In
data warehouses, materialized views can be used to pre compute and store
aggregated data such as the sum of sales. Materialized views in these
environments are typically referred to as summaries, because they store
summarized data. They can also be used to pre compute joins with or without
aggregations. A materialized view eliminates the overhead associated with
expensive joins or aggregations for a large or important class of queries.
- It increases the speed of
queries on very large databases. Queries to large databases often involve
joins between tables or aggregations such as SUM, or both. These
operations are very expensive in terms of time and processing power. The
type of materialized view that is created determines how the materialized
view can be refreshed and used by query rewrite.
- It can be used in a
number of ways and almost identical syntax can be used to perform a number
of roles.
- It improves
query performance by pre calculating expensive join and aggregation
operations on the database prior to execution time and storing the results
in the database. In general, rewriting queries to use materialized views
rather than detail table’s results in a significant performance gain.
Where We Can Use Them
In
essence, there are three situations in which we might want to make the same set
of information available in multiple places.
The
first of these is in summary
tables. We provide summary tables in a data warehouse because not
every query is going to need the very detailed information that our fact tables
may provide, and because allowing high‑level queries to scan a much smaller pre‑aggregated
data set reduces our I/O burden.
The
second situation is in dimension
tables. The dimension tables contain lists of all the values in the
key columns of the fact tables, and maybe some more information on those values
such as descriptive text for codes.
The
third situation is in the fact
tables themselves. I will admit this is a bit of a stretch for many
people, but the fact tables are generally the cleansed and transformed versions
of some kind of source data set. That data set may be a set of OLTP database
tables, or a set of flat files, but the fact tables are still in some ways a
duplication of the original data set.
Types of Materialized Views
- Materialized Views with
Joins and Aggregates
- Single-Table Aggregate
Materialized Views
- Materialized Views
Containing Only Joins
Materialized Views
with Joins and Aggregates
In data
warehouses, materialized views would normally contain one of the aggregates.
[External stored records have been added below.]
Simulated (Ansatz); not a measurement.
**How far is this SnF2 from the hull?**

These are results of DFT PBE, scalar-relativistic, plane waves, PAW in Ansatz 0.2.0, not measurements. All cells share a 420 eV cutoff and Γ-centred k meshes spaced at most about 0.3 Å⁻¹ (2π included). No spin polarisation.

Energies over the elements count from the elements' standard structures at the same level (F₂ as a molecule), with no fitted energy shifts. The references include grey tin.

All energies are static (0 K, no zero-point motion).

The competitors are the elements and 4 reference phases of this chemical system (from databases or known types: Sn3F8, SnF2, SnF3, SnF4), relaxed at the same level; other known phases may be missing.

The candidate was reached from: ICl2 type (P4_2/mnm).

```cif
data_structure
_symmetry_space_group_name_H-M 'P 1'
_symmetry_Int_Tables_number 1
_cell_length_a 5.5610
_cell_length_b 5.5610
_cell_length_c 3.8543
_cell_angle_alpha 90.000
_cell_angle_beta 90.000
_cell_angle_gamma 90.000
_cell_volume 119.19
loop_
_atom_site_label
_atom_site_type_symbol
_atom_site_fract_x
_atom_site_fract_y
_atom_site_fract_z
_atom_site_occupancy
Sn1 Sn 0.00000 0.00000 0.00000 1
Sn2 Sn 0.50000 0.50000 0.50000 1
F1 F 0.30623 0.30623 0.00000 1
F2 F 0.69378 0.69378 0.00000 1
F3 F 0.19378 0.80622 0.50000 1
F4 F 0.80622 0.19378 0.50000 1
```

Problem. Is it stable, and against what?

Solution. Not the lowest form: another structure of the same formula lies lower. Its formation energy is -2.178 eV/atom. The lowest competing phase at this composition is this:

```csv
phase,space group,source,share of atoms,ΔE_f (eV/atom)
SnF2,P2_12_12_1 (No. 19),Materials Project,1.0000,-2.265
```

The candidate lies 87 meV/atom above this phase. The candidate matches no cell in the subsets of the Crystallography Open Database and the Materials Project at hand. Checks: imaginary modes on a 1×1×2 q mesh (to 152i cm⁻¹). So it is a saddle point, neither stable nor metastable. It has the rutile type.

For fast refresh to be possible, the SELECT list must contain the entire GROUP
BY columns (if present), and may contain one or more aggregate functions. The
aggregate function must be one of: SUM, COUNT(x), COUNT (*), COUNT (DISTINCT
x), AVG, VARIANCE, STDDEV, MIN, and MAX, and the expression to be aggregated
can be any SQL value expression.
If a
materialized view contains joins and aggregates, then it cannot be fast
refreshed using a materialized view log. Therefore, for a fast refresh to be
possible, only new data can be added to the detail tables and it must be loaded
using the direct path method
Example:
CREATE MATERIALIZED VIEW store_sales_mv
PCTFREE 0 TABLESPACE mviews
STORAGE (initial 16k next 16k pctincrease 0)
BUILD DEFERRED
REFRESH COMPLETE ON DEMAND
ENABLE QUERY REWRITE
AS
SELECT
s.store_name,
SUM(dollar_sales) AS sum_dollar_sales
FROM store s, fact f
WHERE f.store_key = s.store_key
GROUP BY s.store_name;
This example creates a materialized view store_sales_mv that computes the sum of sales by store. It is derived by joining the tables store and fact on the column store_key. The materialized view does not initially contain any data because the build method is DEFERRED. A complete refresh is required for the first refresh of a build deferred materialized view. When it is refreshed, a complete refresh is performed and, once populated; this materialized view can be used by query rewrite.
Single-Table Aggregate Materialized
Views
A
materialized view that contains one or more aggregates (SUM, AVG, VARIANCE,
STDDEV, and COUNT) and a GROUP BY clause may be based on a single table. The
aggregate function can involve an expression on the columns such as SUM(a*b).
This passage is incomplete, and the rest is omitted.